From 0be564c6ce18e204468f9e356d4e7c96d6c0bc97 Mon Sep 17 00:00:00 2001
From: Bernd Doser <bernd.doser@h-its.org>
Date: Fri, 17 Nov 2023 14:32:41 +0100
Subject: [PATCH] Fix #45: Memory leak

---
 callbacks/log_reconstruction_callback.py  | 58 +++++++++++++----------
 tests/test_log_reconstruction_callback.py |  2 +-
 2 files changed, 35 insertions(+), 25 deletions(-)

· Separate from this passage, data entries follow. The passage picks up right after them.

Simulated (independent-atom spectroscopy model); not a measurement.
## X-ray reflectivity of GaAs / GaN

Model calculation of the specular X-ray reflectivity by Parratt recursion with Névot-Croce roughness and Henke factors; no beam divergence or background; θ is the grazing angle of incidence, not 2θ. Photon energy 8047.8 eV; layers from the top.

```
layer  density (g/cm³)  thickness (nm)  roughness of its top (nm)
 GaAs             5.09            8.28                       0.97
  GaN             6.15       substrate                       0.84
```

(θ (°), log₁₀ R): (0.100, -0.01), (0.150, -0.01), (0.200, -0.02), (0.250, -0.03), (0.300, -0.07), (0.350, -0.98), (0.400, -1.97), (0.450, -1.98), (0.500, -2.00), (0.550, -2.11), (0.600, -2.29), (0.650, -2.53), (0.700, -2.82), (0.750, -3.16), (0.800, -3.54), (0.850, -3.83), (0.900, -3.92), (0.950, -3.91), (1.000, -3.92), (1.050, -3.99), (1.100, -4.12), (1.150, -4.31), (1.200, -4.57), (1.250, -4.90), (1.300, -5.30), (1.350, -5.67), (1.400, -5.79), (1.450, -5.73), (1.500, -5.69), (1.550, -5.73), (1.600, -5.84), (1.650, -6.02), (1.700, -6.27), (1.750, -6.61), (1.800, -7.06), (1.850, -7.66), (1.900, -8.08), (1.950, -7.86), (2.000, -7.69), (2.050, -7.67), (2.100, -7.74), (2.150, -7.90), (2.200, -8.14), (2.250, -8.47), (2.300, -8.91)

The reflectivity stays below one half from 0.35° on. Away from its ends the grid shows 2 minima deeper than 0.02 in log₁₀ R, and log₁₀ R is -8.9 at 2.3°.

diff --git a/callbacks/log_reconstruction_callback.py b/callbacks/log_reconstruction_callback.py
index 11252d4..a8de913 100644
--- a/callbacks/log_reconstruction_callback.py
+++ b/callbacks/log_reconstruction_callback.py
@@ -1,7 +1,12 @@
-import matplotlib.pyplot as plt
+import gc
+
+import matplotlib
 import torch
 import torchvision.transforms.functional as functional
 from lightning.pytorch.callbacks import Callback
+from matplotlib import figure
+
+matplotlib.use('Agg')
 
 
 class LogReconstructionCallback(Callback):
@@ -27,24 +32,20 @@ def on_train_epoch_end(self, trainer, pl_module):
             batch_size = samples.shape[0]
             losses = torch.zeros(batch_size, pl_module.rotations)
             images = torch.zeros(
-                (
-                    batch_size,
-                    3,
-                    pl_module.input_size,
-                    pl_module.input_size,
-                    pl_module.rotations,
-                )
+                batch_size,
+                3,
+                pl_module.input_size,
+                pl_module.input_size,
+                pl_module.rotations,
             )
             recons = torch.zeros(
-                (
-                    batch_size,
-                    3,
-                    pl_module.input_size,
-                    pl_module.input_size,
-                    pl_module.rotations,
-                )
+                batch_size,
+                3,
+                pl_module.input_size,
+                pl_module.input_size,
+                pl_module.rotations,
             )
-            coords = torch.zeros((batch_size, pl_module.z_dim, pl_module.rotations))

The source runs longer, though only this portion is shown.